Is There A Bit Of Light At The End Of The Wheat Tunnel?

23/01/14 -- EU grains were mostly a bit firmer. Wheat gained support from strong underlying demand.

Jan 14 London wheat went off the board with a whimper, unchanged and untraded at GBP150.50/tonne, whilst new crop Nov 14 was also flat at GBP143.75/tonne. Other months were up to GBP0.50/tonne higher. Mar 14 Paris wheat rose EUR0.75/tonne to EUR193.75/tonne, Mar 14 Paris corn was up EUR1.25/tonne at EUR173.75/tonne and Feb 14 Paris rapeseed was EUR1.50/tonne higher at EUR358.50/tonne.

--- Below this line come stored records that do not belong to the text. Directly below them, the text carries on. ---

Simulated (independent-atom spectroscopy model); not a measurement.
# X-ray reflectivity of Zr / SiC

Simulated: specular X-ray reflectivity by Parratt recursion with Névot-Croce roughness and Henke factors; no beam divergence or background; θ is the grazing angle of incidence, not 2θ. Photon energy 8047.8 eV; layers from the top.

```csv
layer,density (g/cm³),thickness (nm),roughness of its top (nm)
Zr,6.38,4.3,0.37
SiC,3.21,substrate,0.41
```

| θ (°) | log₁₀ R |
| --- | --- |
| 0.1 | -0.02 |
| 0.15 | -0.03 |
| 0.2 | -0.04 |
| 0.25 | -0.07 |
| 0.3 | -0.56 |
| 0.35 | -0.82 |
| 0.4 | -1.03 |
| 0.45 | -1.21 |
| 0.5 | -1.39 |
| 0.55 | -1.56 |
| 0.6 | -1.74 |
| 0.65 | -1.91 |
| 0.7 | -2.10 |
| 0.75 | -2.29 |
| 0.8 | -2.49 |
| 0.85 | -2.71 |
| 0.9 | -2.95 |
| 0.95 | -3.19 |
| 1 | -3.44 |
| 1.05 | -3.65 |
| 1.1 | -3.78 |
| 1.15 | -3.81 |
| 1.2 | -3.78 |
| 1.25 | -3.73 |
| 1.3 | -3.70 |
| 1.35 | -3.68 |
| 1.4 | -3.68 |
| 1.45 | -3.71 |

Very strong demand for wheat is coming to the fore with prices at, or near, multi-year lows.

Algeria bought around 500 TMT of wheat yesterday, Egypt has already been a big volume buyer this month, and Saudi Arabia today entered the fray, with it's first public wheat tender since early November.

They are in the market for 660 TMT, comprising 550 TMT of hard wheat and 110 TMT of soft wheat for April/June shipment.

Iraq bought 350 TMT of hard wheat from Australia, Canada and the US yesterday too. Meanwhile China are said to be actively shopping for around 200 TMT of Australian and/or US wheat.

Brussels announced that they'd issued 819 TMT of soft wheat export licences this past week - the second largest weekly total of the season so far. That takes the total volume granted for export so far in 2013/14 to an impressive 16.7 MMT. That's almost 6 MMT, or more than 50%, ahead of where we were a year ago at this time.

The USDA's current forecast for the season is for the EU-28 to export only 15% more wheat in 2013/14 than in 2012/13.

Persistent wetness remains an issue in some parts of the UK, France and Italy. There's also some talk of winterkill potential in Russia and Ukraine as well as the US.

Whilst it's probably unlikely that losses will be serious, there's maybe enough uncertainty to encourage a bit of short-covering.